Zero'ing memory, compiler optimizations and memset_s
tl;dr: use this code
When a program uses a secret key for some cryptographic operation, it will store it somewhere in memory. This is a problem because it is trivial to read what has been previously stored in memory from a different program, just create something like this:
#include <stdio.h>
int main(){
    unsigned char a[5000];
    for(int i = 0; i < 10000; i++) {
        printf("x", a[i]);
    }
    printf("\n");
}
This will print out whatever was previously there in memory, because the buffer a is not initialized to zeros. Actually, C seldom initializes things to zeros, it can if you specifically use something like calloc instead of malloc or static in front of a global variable/struct/…
EDIT: as Fred Akalin pointed to me, it looks like this is fixed in most modern OS. Colin Perceval notes that there are other issues with not zero’ing memory:
if someone is able to exploit an unrelated problem — a vulnerability which yields remote code execution, or a feature which allows uninitialized memory to be read remotely, for example — then ensuring that sensitive data (e.g., cryptographic keys) is no longer accessible will reduce the impact of the attack. In short, zeroing buffers which contained sensitive information is an exploit mitigation technique.
This is a problem.
To remove a key from memory, developers tend to write something like this:
memset(private_key, 0, sizeof(*private_key));
Unfortunately, when the compiler sees something like this, it will remove it. Indeed, this code is useless since the variable is not used anymore after, and the compiler will optimize it out.
How to fix this issue?
A memset_s function was proposed and introduced in C11. It is basically a safe memset (you need to pass in the size of the pointer you’re zero’ing as argument) that will not get optimized out. Unfortunately as Martin Sebor notes:
memset_s is an optional feature of the C11 standard and as such isn’t really portable. (AFAIK, there also are no conforming C11 implementations that provide the optional Annex K in which the function is defined.)
To use it, a #define at the right place can be used, and another #define is used as a notice that you can now use the memset_s function. 
#define __STDC_WANT_LIB_EXT1__ 1
#include <string.h>
#include <stdlib.h>
// ...
#ifdef __STDC_LIB_EXT1__
memset_s(pointer, size_data, 0, size_to_remove);
Unfortunately you cannot rely on this for portability. For example on macOS the two #define are not used and you need to use memset_s directly.
Martin Sebor adds in the same comment:
The GCC -fno-builtin-memset option can be used to prevent compatible compilers from optimizing away calls to memset that aren’t strictly speaking necessary.
Unfortunately, it seems like macOS’ gcc (which is really clang) ignores this argument.
What else can we do?
I asked Robert Seacord who always have all the answers, here’s what he gave me in return:
void *erase_from_memory(void *pointer, size_t size_data, size_t size_to_remove) {
    if(size_to_remove > size_data) size_to_remove = size_data;
    volatile unsigned char *p = pointer;
    while (size_to_remove--){
       *p++ = 0;
    }
    return pointer;
}
Does this volatile keyword works?
Time to open gdb (or lldb) to verify what the compiler has done. (This can be done after compiling with or without -O1, -O2, -O3 (different levels of optimization).)
Let’s write a small program that uses this code and debug it:
int main(){
    char a[6] = "hello";
    printf("%s\n", a);
    erase_from_memory(a, 6, 6);
}

- we open gdb with the program we just compiled
- we set a break point on main
- we run the program which will stop in main

We notice a bunch of movb $0x0 ...
Is this it? Let’s put a breakpoint on the first one and see what the stack pointer (rsp) is pointing to.

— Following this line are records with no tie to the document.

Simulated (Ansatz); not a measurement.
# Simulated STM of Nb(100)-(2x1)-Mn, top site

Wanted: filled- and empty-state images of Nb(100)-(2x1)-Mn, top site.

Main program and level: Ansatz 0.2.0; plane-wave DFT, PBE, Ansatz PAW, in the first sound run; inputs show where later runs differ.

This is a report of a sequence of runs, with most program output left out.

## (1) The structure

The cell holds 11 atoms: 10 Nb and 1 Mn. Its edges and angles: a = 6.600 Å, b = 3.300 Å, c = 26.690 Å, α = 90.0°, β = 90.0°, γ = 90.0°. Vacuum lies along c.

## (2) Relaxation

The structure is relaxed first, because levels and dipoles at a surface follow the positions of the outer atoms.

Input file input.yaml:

It’s pointing to the string “hello” as we guessed.

Going to the next instruction via ni, we can then see that the first letter h has been removed. Going over the next instructions, we see that the full string end up being zero’ed.

It’s a success!
The full code can be seen here as an erase_from_memory.h header file that you can just include in your codebase:
#ifndef __ERASE_FROM_MEMORY_H__
#define __ERASE_FROM_MEMORY_H__ 1
#define __STDC_WANT_LIB_EXT1__ 1
#include <stdlib.h> 
#include <string.h>
void *erase_from_memory(void *pointer, size_t size_data, size_t size_to_remove) {
  #ifdef __STDC_LIB_EXT1__
   memset_s(pointer, size_data, 0, size_to_remove);
  #else
   if(size_to_remove > size_data) size_to_remove = size_data;
     volatile unsigned char *p = pointer;
     while (size_to_remove--){
         *p++ = 0;
     }
  #endif
    return pointer;
}
#endif // __ERASE_FROM_MEMORY_H__
Many thanks to Robert Seacord!
PS: here is how libsodium does it
EDIT: As Colin Percival wrote here, this problem is far from being solved. Secrets can get copied around in (special) registers which won’t allow you to easily remove them.